Insurance and reinsurance undertakings shall immediately inform the Autorité de contrôle prudentiel et de résolution if they become aware that the Solvency Capital Requirement no longer complies with the provisions of Article L. 352-1 or that there is a risk that it will no longer do so within the next three months.
They submit a realistic recovery plan to the Autorité de contrôle prudentiel et de résolution for approval within two months of establishing that the Solvency Capital Requirement has not been met.
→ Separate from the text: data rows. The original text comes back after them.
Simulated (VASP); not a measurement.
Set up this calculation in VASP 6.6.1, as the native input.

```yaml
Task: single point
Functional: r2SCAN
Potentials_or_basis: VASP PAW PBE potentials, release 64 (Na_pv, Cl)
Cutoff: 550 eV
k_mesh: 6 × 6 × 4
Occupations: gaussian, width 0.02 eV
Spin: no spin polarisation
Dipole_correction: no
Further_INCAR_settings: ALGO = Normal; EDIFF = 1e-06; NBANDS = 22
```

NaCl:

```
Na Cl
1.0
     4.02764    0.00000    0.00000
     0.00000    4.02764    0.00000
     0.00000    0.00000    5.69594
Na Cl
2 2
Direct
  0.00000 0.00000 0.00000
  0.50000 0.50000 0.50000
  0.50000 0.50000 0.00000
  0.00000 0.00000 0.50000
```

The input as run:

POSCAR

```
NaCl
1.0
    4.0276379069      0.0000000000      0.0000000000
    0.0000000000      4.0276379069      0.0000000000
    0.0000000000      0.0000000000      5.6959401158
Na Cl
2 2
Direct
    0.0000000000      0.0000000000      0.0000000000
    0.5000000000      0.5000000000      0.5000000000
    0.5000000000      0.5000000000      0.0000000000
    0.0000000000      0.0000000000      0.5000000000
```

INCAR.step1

Where a recovery plan has been submitted to the Autorité de contrôle prudentiel et de résolution for approval, the latter shall refrain from issuing the certificate referred to in the third paragraph of Article L. 324-1 or in the first paragraph of Article L. 324-1-2, for as long as it considers that the rights of policyholders and beneficiaries of insurance contracts or the contractual obligations of reinsurance undertakings are threatened.
The Autorité de contrôle prudentiel et de résolution shall require the undertaking concerned to take the necessary measures to re-establish, within six months of the failure to cover the Solvency Capital Requirement being identified, the level of eligible own funds covering the Solvency Capital Requirement or to reduce its risk profile in order to guarantee coverage of the Solvency Capital Requirement. The authority may, if necessary, extend this period by a further three months.
The Autorité de contrôle prudentiel et de résolution may ask the European Insurance and Occupational Pensions Authority to declare the existence of an exceptional unfavourable situation affecting insurance or reinsurance undertakings representing a significant share of the market or of the activities concerned. The Autorité de contrôle prudentiel et de résolution may then extend the period referred to in the fourth paragraph.
Where the period has been extended pursuant to the fifth paragraph, the undertaking concerned shall submit a progress report to the Autorité de contrôle prudentiel et de résolution every three months setting out the measures taken and the progress made to restore the level of eligible own funds corresponding to the Solvency Capital Requirement or to reduce its risk profile in order to ensure coverage of the Solvency Capital Requirement. If, in the light of this report, the authority considers that no significant progress has been made, it shall interrupt the extension of the deadline.